Simulation / Modeling / Design

5 Cool Automotive Sessions at GTC 2019

NVIDIA GTC is the premier event for AI-driven automotive innovation. See the latest deep learning breakthroughs that are revolutionizing the transportation industry, from the DRIVE AutoPilot Level 2+ solution and cutting-edge simulation to open and flexible self-driving software.

In the video, see a preview of some of the sessions that you can attend.

Autonomous Parking on NVIDIA DRIVE

Volvo

The average American spends 17 hours every year searching for parking. This session will detail how Volvo Cars is working to help drivers find parking spots more efficiently by using computer vision and deep learning. We’ll cover how we’re working with NVIDIA to deliver an autonomous parking system using the NVIDIA DRIVE Xavier AGX architecture.

Beyond Supervised Driving

Toyota Research Institute

The Toyota Research Institute is going beyond supervised learning for automated driving and exploring problems that affect research and development of long-term, large-scale autonomous robots. These problems include unsupervised domain adaptation, self-supervised learning, and robustness to edge cases. This session will dive into robotics systems, especially end-to-end vs. modular design and human-robot interaction. It will also include some of TRI’s related research directions, especially those around world-scale cloud robotics.

Fast Neural Network Inference with TensorRT on Autonomous Vehicles

Zoox

Autonomous driving systems use various neural network models that require extremely accurate and efficient computation on GPUs. This session will outline how Zoox employs two strategies to improve inference performance (i.e., latency) of trained neural network models without loss of accuracy: (1) inference with NVIDIA TensorRT, and (2) inference with lower precision (i.e., Fp16 and Int8). We will share our learned lessons about neural network deployment with TensorRT and our current conversion workflow to tackle limitations.

The Road to 1,000 Meters: New Perception System Breakthrough

TuSimple

A large truck driving on an interstate at 65 miles per hour requires about 100 meters to execute an emergency stop, so perception range is critical for safety. This session will outline how TuSimple achieved an unprecedented autonomous truck perception length of 1,000 meters, more than three times what’s possible with current lidar systems. We’ll talk about the challenges of achieving this benchmark and why a new standard must be set for autonomous truck perception-system range.
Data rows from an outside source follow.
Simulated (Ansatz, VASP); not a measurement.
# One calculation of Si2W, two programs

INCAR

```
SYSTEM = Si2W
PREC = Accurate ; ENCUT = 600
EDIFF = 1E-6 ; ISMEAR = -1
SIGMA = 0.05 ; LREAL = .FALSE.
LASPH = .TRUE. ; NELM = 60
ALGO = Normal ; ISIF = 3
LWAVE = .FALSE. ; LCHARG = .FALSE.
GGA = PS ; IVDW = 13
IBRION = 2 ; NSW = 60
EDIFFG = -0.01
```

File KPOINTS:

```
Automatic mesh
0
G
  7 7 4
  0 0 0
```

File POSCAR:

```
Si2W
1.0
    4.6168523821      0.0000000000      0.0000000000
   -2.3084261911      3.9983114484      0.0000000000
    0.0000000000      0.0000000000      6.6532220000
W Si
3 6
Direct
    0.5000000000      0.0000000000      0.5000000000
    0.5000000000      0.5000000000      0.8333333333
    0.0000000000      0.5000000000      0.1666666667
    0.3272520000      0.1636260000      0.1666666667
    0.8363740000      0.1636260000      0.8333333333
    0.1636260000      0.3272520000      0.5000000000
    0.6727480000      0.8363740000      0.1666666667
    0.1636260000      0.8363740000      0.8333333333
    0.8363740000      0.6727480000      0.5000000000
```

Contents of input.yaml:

The Grocery Run of the Future: How Camera-First Self-Driving Technology Is Changing Retail

AutoX

Learn how AutoX’s camera-first self-driving technology is changing grocery shopping with autonomous food delivery. This session will introduce AutoX’s autonomous vehicle technology, designed with deep learning, robotics and computer vision incorporated into its AI. We will explain how we use cameras, sensor fusion, large-scale high-definition 3-D mapping and simulation to make ultra-robust autonomous vehicle software and hardware. We have combined our proprietary camera-first technology with our in-house sensor fusion technology to recreate the way humans see and drive.